It turns out that the state where a student attends school has a greater impact on how they learn than the school's location, size or sector, according to a blunt assessment of state-by-state results released by the Grattan Institute.
High-achieving students in Victorian secondary schools made three months less progress in numeracy than their peers in NSW.
But Victorian schools were the star performers when it came to supporting disadvantaged students, who made four months more progress than the national average from years 7 to 9.
“We need to continue to support disadvantaged students,” report co-author Peter Goss said. “We are doing a better job than other parts of the country.”
The report suggests Victoria and NSW should swap notes on how to accommodate students on the two ends of the spectrum.
It singles out Victoria’s early adoption of needs-based funding and its push to increase participation in early learning as key drivers behind the standout performance of its disadvantaged schools.
Meanwhile, NSW’s strong focus on policies for gifted and high-achieving students has lifted the performance of its advantaged schools, defined in the report as schools with a high socio-economic profile.
It argues this is a better measure of the value added by a school.
This measure is also the focus of the Gonski 2.0 review into school funding, which has a goal of delivering a year of improvement in results for every student every year.
The report also reveals that once a student’s socioeconomic circumstances are taken into account, there's little difference between state, independent and Catholic schools.
“Choosing by school sector isn’t going to help you much, if at all,” Dr Goss said.
On a national level, Australian students in low-achieving schools make only half the progress in numeracy from Year 7 to Year 9 as their peers in high-achieving schools, and 30 per cent less progress in reading.
Victorian Education Minister James Merlino said while he welcomed the report, it only covered data up until 2016, when the government's education state agenda kicked in.
"These reforms are clearly working," he said.
"2018 NAPLAN results show we are now leading the nation in the primary years, our Year 7 students were among the nation’s top performers and Victorian Year 9 students saw their results improve in four out of five testing areas.”
He said the government was working to lift results across the board and schools responded to the needs of all students, including those with higher abilities.
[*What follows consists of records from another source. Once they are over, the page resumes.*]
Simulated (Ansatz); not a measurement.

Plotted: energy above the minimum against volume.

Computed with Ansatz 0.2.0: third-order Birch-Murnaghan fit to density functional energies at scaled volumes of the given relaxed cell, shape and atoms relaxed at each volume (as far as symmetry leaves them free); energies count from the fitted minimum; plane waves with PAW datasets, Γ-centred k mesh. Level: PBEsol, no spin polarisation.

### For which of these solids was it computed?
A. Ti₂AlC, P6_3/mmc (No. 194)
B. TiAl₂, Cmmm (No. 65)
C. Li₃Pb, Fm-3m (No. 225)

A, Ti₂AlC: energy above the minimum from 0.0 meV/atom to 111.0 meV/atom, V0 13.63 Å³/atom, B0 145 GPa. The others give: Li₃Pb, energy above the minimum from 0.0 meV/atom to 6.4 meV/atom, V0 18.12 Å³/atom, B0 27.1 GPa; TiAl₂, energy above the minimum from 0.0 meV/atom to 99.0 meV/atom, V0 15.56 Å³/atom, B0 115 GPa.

While the ACT is one of the country's star performers in NAPLAN achievement data, it's the worst performer when it comes to improvement.
"On a like-for-like basis, its students make two to three months less progress than the national average in both primary and secondary school," the report said.
And Northern Territory and Tasmanian schools, which are "perennially labelled as under-performers", achieve progress that is on par with similar interstate schools.